Yahoo Ordered to Face Privacy Claims Over Scanned E-Mail

Yahoo! Inc. (YHOO) was ordered to face claims it illegally shared the content of e-mails in the latest ruling to hold Internet companies accountable for how they convert users’ personal data into advertising dollars.

Privacy lawsuits against Yahoo, Google Inc. (GOOGL) and LinkedIn Corp. (LNKD) are gaining more attention after a ruling by U.S. District Judge Lucy H. Koh in March that Google’s privacy policy was vague and possibly misleading about how it mined e-mails for information. The most popular search engine later changed its user terms.

The cases are requiring Koh and her colleagues in San Jose, California, to reconcile wiretap laws written in the landline-phone era with users’ concerns about how companies use the troves of data generated when people send e-mails and surf online.

Koh yesterday allowed e-mail users to pursue Yahoo’s alleged violation of a California anti-wiretapping and anti-eavesdropping law that prohibits unauthorized interceptions of communications. The judge rejected Yahoo’s claims that the law can’t be applied because e-mails it received en-route to a recipient are in electronic storage rather than in transit. Concluding she couldn’t know that until the case is more developed and the two sides exchange information, Koh said the lawsuit could go forward on that allegation.

‘Important Message’

David Straite, a lawyer representing the users, said in an e-mail that part of the ruling “sends an important message, one that we’ve seen in other cases, that Silicon Valley must respect the California legislature’s decision to provide greater privacy protections than the federal government does.”

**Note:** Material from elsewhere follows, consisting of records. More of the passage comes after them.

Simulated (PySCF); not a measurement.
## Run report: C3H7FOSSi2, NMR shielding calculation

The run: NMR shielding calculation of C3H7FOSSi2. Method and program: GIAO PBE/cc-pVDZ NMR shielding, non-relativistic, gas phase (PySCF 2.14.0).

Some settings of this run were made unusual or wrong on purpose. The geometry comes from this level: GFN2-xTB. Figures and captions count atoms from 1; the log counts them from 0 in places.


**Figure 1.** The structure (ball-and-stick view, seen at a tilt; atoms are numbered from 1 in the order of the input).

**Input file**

Sara Gorman, a spokeswoman for Sunnyvale, California-based Yahoo, declined to comment on the decision.

Koh granted Yahoo’s request to throw out an invasion of privacy claim under California’s constitution. She also dismissed a federal wiretap claim that the company’s terms of service don’t notify users that their e-mails with non-subscribers of Yahoo Mail will be intercepted, scanned and analyzed to create user profiles and for advertising purposes. The judge also set aside a claim that Yahoo failed to properly disclose it would collect and store the content of users’ e-mails for future use.

Koh permitted users to go forward with an allegation brought under a different provision in wiretap law that Yahoo illegally disclosed to third parties the content of e-mails between Yahoo Mail users and people with non-Yahoo addresses.

The judge is presiding over a group of lawsuits filed against Yahoo last year that seek class-action status.

The case is Holland v. Yahoo! Inc., 13-cv-04980, U.S. District Court, Northern District of California (San Jose).